Every situation is unique. Reacting to a child’s disclosure of sexual abuse with the right amount of appropriateness, care and sensitivity is not easy. No one ever does it perfectly. And if, in addition, the person committing the abuse is someone we love, the sense of betrayal makes it more complex. Our allegiances to those we care about can seem not only tested, but divided. But healing is possible for everyone involved.
Adults and children have different needs.
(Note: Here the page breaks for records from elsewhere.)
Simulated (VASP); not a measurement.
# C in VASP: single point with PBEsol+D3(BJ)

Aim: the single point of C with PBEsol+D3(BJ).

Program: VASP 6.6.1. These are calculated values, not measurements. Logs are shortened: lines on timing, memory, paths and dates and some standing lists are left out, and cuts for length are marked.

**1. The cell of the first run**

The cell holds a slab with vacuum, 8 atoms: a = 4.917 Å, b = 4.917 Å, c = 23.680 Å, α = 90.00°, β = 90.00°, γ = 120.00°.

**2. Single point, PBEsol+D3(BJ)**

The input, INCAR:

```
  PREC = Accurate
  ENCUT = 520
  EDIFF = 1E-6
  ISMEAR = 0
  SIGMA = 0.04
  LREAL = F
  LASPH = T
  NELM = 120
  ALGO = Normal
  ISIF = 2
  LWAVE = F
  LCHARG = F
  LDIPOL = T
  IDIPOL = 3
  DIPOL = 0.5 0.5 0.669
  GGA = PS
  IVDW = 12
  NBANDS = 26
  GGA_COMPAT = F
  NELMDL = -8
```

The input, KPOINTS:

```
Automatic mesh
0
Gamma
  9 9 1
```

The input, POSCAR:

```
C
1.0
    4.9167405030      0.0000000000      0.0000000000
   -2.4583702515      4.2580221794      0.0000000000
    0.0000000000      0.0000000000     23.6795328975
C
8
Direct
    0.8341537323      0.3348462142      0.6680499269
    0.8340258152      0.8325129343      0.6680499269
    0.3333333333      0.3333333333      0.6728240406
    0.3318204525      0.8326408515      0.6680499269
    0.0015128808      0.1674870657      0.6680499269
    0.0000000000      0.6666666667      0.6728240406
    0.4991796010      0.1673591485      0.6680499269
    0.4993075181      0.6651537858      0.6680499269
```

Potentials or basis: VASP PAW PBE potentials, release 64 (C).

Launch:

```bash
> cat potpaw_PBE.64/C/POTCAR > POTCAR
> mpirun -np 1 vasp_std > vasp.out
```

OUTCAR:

The ways in which adults respond to a child’s disclosure effects the child’s concept of the abuse as well as their handling of the recovery process. One of the most difficult parts of helping a child cope with sexual abuse may be keeping the needs and reactions of the adult separate from those of the child. When we, as adults, are able to respond with care and without threats of punishment to anyone, then we play an even more important role in boosting our child’s ability to move toward an experience of safety and healing.
What a child needs to hear.
If you think a child is attempting to tell you about a situation of sexual abuse, it is important that you remain calm and let the child know that they did the right thing by telling you. Let the child know that you believe what they are telling you is true (even if it is hard for you to consider or accept). Assure the child that you will do whatever you can to prevent the abuse from happening again. Keep in mind that threats of violence or punishment to the person who abused them may frighten a child even more, especially if the child still has positive feelings toward this person.
What a child needs you to do.
The child’s well-being and sense of safety need to be the primary focus. Even if you have trouble believing the disclosure, it’s important to let the child know they will be protected. Additionally, it’s important that adults demonstrate to the child that he/she deserves protection by limiting contact with the person who has been abusive. Be careful, though, not to make absolute promises that the abuse will stop. Broken promises are harmful to any child – especially one who is already feeling betrayed. Rather, reassure the child that once he/she -- and the person who is harming them -- receive help, the situation can get better.
Don’t go it alone.
Do the best you can and get help. Although you may be tempted to handle a disclosure on your own, it is best to seek the guidance of a competent professional. Find specialized treatment for everyone. Keep reminding yourself that everyone – including the person accused of the abuse – is in need of healing.